So what’s happened

Well New Orleans came and went. How do I feel about the trip? Mixed. I had some fun… and also made good work contacts. I was a good girl, no bar fights, no going home with a stranger…. however, I did drink quite a bit. The thing about NOLA and in particular, Bourbon street, which was just inches from my hotel, is that drinking is the Number 1 activity. All day, all night people are drinking in the streets. There is bar, after bar, after bar. Music, people, tons of action. The streets essentially smell like a frat party and the next day certainly looks like it too with the many littered plastic cups, big sippy bottles emptied of their frozen alcoholic slushy, beads, feathers and mess. When you look at it at a high level, it’s just down right gross. In fact, the first day I was like, ew, why do people do this… but then I started getting the “well, when in Rome” mentality and I started to enjoy the loud music, the annoying crazy drunks and the stench - well you can just get used to it after a few days. Needless to say, all was going well until my last day.

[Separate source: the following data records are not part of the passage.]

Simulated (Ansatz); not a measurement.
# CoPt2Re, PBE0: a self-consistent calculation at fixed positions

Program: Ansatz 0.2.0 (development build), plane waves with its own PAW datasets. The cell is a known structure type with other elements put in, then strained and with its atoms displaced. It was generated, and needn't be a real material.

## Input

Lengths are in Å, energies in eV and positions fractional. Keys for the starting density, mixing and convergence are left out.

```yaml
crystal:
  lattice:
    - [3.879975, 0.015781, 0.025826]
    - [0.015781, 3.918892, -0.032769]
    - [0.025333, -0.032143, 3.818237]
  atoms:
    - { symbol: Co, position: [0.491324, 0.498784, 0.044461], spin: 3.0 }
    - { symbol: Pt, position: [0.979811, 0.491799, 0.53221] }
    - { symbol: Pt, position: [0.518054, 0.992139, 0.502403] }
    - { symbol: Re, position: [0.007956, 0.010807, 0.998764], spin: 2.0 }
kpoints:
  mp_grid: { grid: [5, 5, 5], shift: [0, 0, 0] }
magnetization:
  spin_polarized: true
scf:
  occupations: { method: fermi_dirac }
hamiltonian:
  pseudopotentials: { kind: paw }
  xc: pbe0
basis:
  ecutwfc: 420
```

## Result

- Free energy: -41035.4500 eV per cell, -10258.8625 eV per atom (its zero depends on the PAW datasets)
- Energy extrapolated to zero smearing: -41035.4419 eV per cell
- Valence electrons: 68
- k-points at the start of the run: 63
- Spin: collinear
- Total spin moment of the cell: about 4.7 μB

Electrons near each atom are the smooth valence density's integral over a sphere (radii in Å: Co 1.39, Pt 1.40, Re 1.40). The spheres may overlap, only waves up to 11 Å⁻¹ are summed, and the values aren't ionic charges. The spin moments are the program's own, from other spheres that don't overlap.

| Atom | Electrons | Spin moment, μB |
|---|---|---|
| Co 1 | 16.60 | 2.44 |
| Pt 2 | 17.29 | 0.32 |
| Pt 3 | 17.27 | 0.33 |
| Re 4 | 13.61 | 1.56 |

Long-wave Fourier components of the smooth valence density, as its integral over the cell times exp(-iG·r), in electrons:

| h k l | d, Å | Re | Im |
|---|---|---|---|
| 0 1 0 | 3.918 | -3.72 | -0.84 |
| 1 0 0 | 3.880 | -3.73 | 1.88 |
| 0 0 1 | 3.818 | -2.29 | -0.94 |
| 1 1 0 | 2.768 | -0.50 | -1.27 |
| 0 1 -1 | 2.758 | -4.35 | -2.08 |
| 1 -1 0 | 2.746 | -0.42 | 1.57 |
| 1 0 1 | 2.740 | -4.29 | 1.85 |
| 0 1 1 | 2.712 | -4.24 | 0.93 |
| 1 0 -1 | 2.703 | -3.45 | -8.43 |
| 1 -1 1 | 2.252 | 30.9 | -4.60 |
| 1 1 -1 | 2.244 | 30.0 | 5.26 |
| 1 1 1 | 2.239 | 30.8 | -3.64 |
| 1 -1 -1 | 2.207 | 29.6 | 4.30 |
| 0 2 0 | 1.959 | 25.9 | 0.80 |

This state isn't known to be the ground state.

NOLA is one of those cities close enough to the border of time zones that honestly I kept forgetting it was an hour behind. I had in my mind, get up, pack, check out, go do the souvenir shopping and be at the airport by 330. Once the plan was in my mind, I never questioned it. I should have because I did a double wrong calculation - which actually should have made me earlier but heck, I had a few drinks. The shopping was fine but then I thought, one more pit stop for a bite and drink. And then Jason walked in… Jason, my favorite name in the whole world. Jason, my age, kind of good looking, starts conversation - about the one-woman singer who is singing all our favorite tunes.

Jason talks exactly the way I would - he’s like me, only a guy. I am in instant connection and he even says, darn, it sucks you are leaving today, we could hang out. I bet my unconscious mind took over at this point. That and my food was taking forever but the time was ticking and I hardly paid attention. Finally, my food came and some little bit of sense hit me. Jason gives me his number anyway (just in case) and off I fly to get my bags and hop an Uber. It’s now 330, and when I should be there… no Ubers. I am. panicked. I run to the front desk asking if they know why there are no Ubers. For one, I should have realized it was the last day of the conference and everyone in Gods green earth is leaving NOLA. That’s about 30K people who were at my conference. I ask what to do, and she, who is actually a he says they can call a cab but it will take 30 minutes. But she warns on top of it, they get rush hour starting at 4, 430 and that will set me back another 45 minutes so we are now talking essentially an hour and half which is way too long. After fumbling with a half-active brain I make the call… I am going to miss my flight, book another room, stay, get drunk and call Jason. The ramifications of leaving the next day hadn’t hit me yet as I am forgetting that I have calls from 10-6pm straight with no breaks.. how did I even think I’d make this work? Meanwhile, the stupid margarita, or cosmo or beer I drank because it’s all a blur in NOLA is clouding any positive thoughts at this point so I sheepishly return to the desk, and fortunately get back another room for the night.

I book another flight, luckily there was even one available the next day… again, not thinking out the full plan but figuring, if I have to cancel calls, so be it. I unpack only the minimum and figure - head back out, no use sitting here wallowing in my error. Plus, I have Jason to text. I send him a note and he says he just got checked into his hotel… a half an hour away. I was like, why are you staying that far from here? I asked myself that, not him. Regardless I thought, he’d be a fool to return so I set myself up anyway to have fun. I knew my mistake was made by poor decision to not stay on top of the time but have a few drinks and float like I didn’t care. I decided - get my tarot cards read, that will help. On Bourbon and the surrounding streets random “psychics” sit about with a little table and their cards. I met a lovely young woman with a few random piercings. While my reading was pretty spot on… it only gave me a good and bad vibe. Needless to say, I went back to enjoy the music of the local bars and laugh at people. There are plenty of characters. Even was approached by 2 guys, who didn’t know each other but we sort of all three hung out. One ended up leaving, thank goodness because he looked like a creep while the other stayed and even proposed hooking up. He told me he and his wife swing. I was like, no, you probably don’t…but that is one way to try to get some when you already showed me a. picture of her when we first started chatting. Why do men do that… oh look, here’s my pretty wife… now will you make out with me? Sick. I returned to my room safely - knowing my mother would kill me even though I’m 46 years old for the debacle. The next day, all I can say was nightmare. From the airport, to trying to work, to the delays. One of the most stressful days of my life. I will.. never… miss a flight again.